Amanda Lee Koe's DELAYED RAYS OF A STAR

This is one of the few novels by Singaporeans that I did not feel was a duty to read, but a real pleasure. I admire the ambition, not only in its range of characters, settings, times, and scenes, but also in its daring depiction of such well-known historical personages such as Hitler, Goebbels, and Walter Benjamin (in addition to the three female stars, Marlene Dietrich, Anna May Wong, and Leni Reifenstahl). It could have fallen on its face, but it did not; it throbs with life. The self-awareness invested in Benjamin, in particular, is Shakespearean. If the prologue about the Berlin Press Ball, which brings together the three female protagonists, feels stagey, the reader lives the last days of Benjamin with him as in a dramatic monologue.

The novel does own a few non-fatal weaknesses. The slight over-deliberateness in the construction and juxtaposition of scenes. The occasional flamboyance in the language, including distracting puns and wordplay. The chapter titles are coquettish, and in one case misleading (Marlon Brando is brandished but does not really enter the story), but perhaps that is the way of the coquette. Like its film stars, the novel wants so much to be loved, and everywhere is conscious of the perils and patrimony of that desire.

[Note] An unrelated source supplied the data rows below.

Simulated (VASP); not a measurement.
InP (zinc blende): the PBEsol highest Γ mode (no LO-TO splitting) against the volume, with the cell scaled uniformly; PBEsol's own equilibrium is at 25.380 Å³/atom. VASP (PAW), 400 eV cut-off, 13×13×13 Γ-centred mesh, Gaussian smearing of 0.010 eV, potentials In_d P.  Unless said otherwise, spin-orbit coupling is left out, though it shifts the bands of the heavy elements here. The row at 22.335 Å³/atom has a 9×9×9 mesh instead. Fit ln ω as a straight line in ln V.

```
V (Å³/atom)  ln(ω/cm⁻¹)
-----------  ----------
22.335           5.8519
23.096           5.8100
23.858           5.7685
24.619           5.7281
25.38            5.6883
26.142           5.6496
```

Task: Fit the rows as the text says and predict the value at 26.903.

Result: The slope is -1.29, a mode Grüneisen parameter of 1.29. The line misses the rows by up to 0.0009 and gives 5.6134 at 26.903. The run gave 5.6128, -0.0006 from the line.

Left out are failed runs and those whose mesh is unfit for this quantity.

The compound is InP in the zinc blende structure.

There is just a little too much of Marlene's piss and stools, for my taste, although the relationship between the aging star and her young Chinese maid is depicted with the keen sympathy that already illuminated her short story "Alice, You Must Be the Fulcrum of Your Own Universe," the best story of her first book Ministry of Moral Panic. The battle scene in the Leni Reifenstahl section is somewhat thin, but Reifenstahl herself is a complex creation, thrown into sharp relief by the sweetness of the soldier and best boy Hans Haas. Anna May Wong is a little too passive, too much of a screen for others' projections, in Lee Koe's novel, but the passivity sets the reader up for the wonderful final confrontation between her and the Chinese film critic, in which the old idea of art's supremacy over politics is burnished anew.

I do not believe that Bogie would kill himself the way he did, but Bebe's return to China is the experience of alienated longing that every immigrant feels upon returning home. "If you went around the world and ended up back in the same spot you started from, is that the same as never having left in the first place?" The novel is a resounding answer to its own question.